County planners presented an updated Transportation Project Prioritization document to the Albemarle Board of Supervisors October 4, and from Crozet’s perspective, the list was more significant for what it didn’t contain than for what it did. Planning staff judged the worthiness of 127 distinct transportation-related construction projects currently proposed for Albemarle County and prioritized them into two tiers. Nine projects located in Crozet were among the 58 included in the first tier list. However, Crozet’s critical Eastern Avenue connector road tumbled from #8 on the county’s 2019 list down to #78 for 2024.
Crozet’s highest-ranked project on the list is a roundabout at the intersection of Rt. 250 and Old Trail Drive, coming in at #3 overall. Kevin McDermott, Acting Director of Planning, described the reasoning behind the ranking. “[Though] the project was not previously ranked [in prior years], and it was not a ‘catalyst’ project [in the Crozet Master Plan], a transportation study that was done associated with the Crozet Master Plan identified it as one of the intersections with the highest levels of congestion,” he said. “It’s also on the VDOT Top 100 Potential for Safety Improvement list, so there are significant safety concerns with that one that got it ranked up there.”
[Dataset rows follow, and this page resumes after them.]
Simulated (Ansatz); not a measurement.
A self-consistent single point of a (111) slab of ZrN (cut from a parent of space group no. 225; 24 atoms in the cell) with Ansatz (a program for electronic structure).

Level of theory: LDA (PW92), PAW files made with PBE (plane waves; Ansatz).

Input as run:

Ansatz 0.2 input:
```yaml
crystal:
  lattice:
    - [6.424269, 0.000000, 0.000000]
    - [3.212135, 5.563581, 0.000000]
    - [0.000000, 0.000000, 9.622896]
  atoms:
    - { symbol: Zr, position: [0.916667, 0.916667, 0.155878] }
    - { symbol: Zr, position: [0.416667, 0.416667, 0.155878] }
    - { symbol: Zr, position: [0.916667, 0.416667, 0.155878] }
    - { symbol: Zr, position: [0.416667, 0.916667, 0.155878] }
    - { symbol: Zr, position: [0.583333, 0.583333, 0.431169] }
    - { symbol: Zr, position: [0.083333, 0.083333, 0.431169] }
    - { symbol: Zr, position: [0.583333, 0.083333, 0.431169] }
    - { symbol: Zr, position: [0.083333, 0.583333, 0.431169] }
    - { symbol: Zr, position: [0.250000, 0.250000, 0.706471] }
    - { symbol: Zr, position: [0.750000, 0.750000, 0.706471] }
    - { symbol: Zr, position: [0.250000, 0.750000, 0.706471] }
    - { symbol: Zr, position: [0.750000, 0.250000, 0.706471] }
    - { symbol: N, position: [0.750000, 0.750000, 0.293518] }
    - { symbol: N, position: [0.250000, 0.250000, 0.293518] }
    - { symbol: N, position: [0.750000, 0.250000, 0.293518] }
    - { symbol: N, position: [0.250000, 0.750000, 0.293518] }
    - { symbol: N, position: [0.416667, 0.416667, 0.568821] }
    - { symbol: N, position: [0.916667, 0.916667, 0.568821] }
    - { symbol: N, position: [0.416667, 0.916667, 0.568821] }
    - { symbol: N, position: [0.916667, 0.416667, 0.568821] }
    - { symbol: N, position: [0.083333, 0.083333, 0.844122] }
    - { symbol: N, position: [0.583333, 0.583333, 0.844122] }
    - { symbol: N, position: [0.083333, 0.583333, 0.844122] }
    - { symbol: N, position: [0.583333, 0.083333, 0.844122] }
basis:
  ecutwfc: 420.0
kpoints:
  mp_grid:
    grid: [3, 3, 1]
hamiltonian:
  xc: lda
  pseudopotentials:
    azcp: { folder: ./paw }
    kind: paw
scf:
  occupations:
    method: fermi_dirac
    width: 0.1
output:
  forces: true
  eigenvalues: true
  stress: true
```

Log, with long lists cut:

McDermott explained that each project was evaluated using six factors: land use, economic development, safety, congestion, equitable accessibility, and environmental impacts. Each project was given a score of 1 to 10 for how well the project would address each factor in its vicinity (for a max total score of 60). For example, a project near large developments or community resources such as parks or schools would receive more points in the land use category. A project in a location where serious vehicular accidents have been occurring would receive more points in the safety category.
At #10 on the list is a Rt. 250 shared use (bicycle/pedestrian) path from “Crozet Drive to Cory Farm Drive,” a project that the report described as also derived from the Master Plan. The Crozet Master Plan’s Transportation chapter, however, lists the community’s top priorities as: sidewalks along Park Road to Brookwood Road, shared-use paths from Highlands to Park Ridge Drive, and sidewalk connections between Downtown and Crozet Park, including Tabor Street and Hill Top Street. (See list below for a roundup of all Crozet-related projects in the first tier.)
Crozet Community Advisory Committee Chair Joe Fore called into the board meeting during the public comment period to express dissatisfaction with the rankings. “My view is that the first tier of the draft priority list doesn’t contain enough projects that support the needs of Crozet residents,” said Fore, “and the projects that are listed in the first tier don’t reflect the community’s prioritization as expressed in the Crozet Master Plan.”
Fore pointed to the sidewalk projects as an example. “The Tabor/High Street pedestrian improvements are listed as the very last project in the First Tier list, at number 56,” he said. “[But] the pedestrian improvements in that area are critical given the increased car traffic that will accompany the expansion of Crozet Park’s facilities and the development of downtown Crozet, so that project should absolutely be higher.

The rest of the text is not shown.